B. Neither parent may alienate a child’s affection for the other parent.
C. Parents must separate any bad feelings for one another from their duties as parents. Their duty is to share the children’s time and share in making parenting decisions. Children must be free to draw their own conclusions about each parent, without the prejudicial influences of the other parent.
D. Children have the right to never hear a parent, or a relative or a friend of a parent, belittle or degrade the other parent.
E. Children have the right to be free of guilt because the parents have decided to separate. They are entitled to honest answers to questions about changes taking place in the family makeup. However, information regarding the divorce case should not be discussed with the children.
F. Parents should never be so preoccupied with their own problems that they fail to meet the children’s needs. Separation of the parents usually has a worse impact on the children than on the parents, a fact both parents should never forget.

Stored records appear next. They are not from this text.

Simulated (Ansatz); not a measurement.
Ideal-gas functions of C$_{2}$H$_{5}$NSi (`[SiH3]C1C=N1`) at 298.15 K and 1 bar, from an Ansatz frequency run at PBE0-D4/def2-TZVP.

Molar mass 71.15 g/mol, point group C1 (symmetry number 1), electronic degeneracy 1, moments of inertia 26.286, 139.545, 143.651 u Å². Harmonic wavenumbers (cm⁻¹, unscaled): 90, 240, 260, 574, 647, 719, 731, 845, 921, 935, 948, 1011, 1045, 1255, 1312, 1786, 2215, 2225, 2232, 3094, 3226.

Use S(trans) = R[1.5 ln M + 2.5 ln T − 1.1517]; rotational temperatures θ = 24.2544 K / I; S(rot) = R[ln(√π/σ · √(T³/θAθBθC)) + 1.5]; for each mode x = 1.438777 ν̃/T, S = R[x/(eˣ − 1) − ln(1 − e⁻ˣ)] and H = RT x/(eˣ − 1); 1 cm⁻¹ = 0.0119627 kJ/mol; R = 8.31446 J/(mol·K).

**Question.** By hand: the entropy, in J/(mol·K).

G. Each parent should openly, honestly, respectfully and regularly communicate with the other parent to avoid misunderstandings. Parents should never argue about the children in front of them.
H. Parents should discuss all differences between them regarding their separation, financial issues and parenting decisions out of the presence of the children. Both parents shall always try to present a united front in handling any problems with the children.
I. Children have the right to regular and continuing contact with both parents. Parents should arrange all visitation and exchanges between themselves and not through the children. The children should never be the messenger between the parents.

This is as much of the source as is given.